Nothing but drywall 02/13/2023

I'm getting really tired of doing the same thing over and over again. Feels like the drywall will never end. But yes, it will end. Just have to keep going. I'm getting really close, right as it is getting really annoying.

We had the inspector out about 6 weeks ago (here), thinking that I had done everything he required to get the power approved for hook up. He DID say to wire all the outlets, ground the disconnect box, and then he would approve the connection to the utilities. But when we came out in late December, suddenly, he didn't like the exposed wiring in between the logs. And he didn't think we were "30 days from moving in". While he was right about the second one, he never mentioned the first one before that day. So, what gives? I asked him.

The big problem, according to him, is that there's a risk that if he lets us have power now, we'll never call him for the final inspection.

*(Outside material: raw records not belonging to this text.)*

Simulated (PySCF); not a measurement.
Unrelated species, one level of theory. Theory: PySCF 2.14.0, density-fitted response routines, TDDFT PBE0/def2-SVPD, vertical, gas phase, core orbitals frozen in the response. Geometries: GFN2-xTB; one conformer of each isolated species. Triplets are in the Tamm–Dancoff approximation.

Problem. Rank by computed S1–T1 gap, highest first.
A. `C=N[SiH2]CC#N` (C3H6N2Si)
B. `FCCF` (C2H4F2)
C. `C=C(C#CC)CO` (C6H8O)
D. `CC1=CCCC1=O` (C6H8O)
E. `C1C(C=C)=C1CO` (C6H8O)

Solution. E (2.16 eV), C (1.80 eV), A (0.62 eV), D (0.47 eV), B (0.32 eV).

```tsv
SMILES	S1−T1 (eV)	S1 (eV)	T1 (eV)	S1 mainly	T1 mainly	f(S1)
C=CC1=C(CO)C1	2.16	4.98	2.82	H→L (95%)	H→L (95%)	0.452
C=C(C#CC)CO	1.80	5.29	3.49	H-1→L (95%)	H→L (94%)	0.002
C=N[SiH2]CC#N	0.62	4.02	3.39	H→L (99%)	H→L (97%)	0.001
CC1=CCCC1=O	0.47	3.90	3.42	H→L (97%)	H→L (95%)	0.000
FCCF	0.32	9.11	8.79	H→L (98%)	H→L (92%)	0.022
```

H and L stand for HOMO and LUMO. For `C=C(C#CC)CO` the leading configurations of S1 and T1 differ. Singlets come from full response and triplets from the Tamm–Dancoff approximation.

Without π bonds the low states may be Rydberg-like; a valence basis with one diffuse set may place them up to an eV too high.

Yes really. That's what he said. I was like, "um. You've been watching me build this thing for 6 years. Do you really think I'm some kind of a "flight risk"? I've poured literally blood into this project, and you think I'm just going to walk away 10 feet from the finish line? Seriously?" He claimed it's happened before. I was like, "why would anyone do that? They can't get an occupancy permit without a final inspection, but they have power - what are they doing - living there in secret?" He said they aren't living in those houses, they just walk away from them. And the city is left holding the bag. Bag of what, I don't know. How does it hurt the city more than the homeowner if they don't finish? Homeowner is the one paying the loan, right? Hundreds of thousands of $. City is only going to miss out of a couple hundred bucks of taxes every year - boo hoo! It doesn't make a lick of sense to me that this would happen enough that they have to make a rule for it. Nope.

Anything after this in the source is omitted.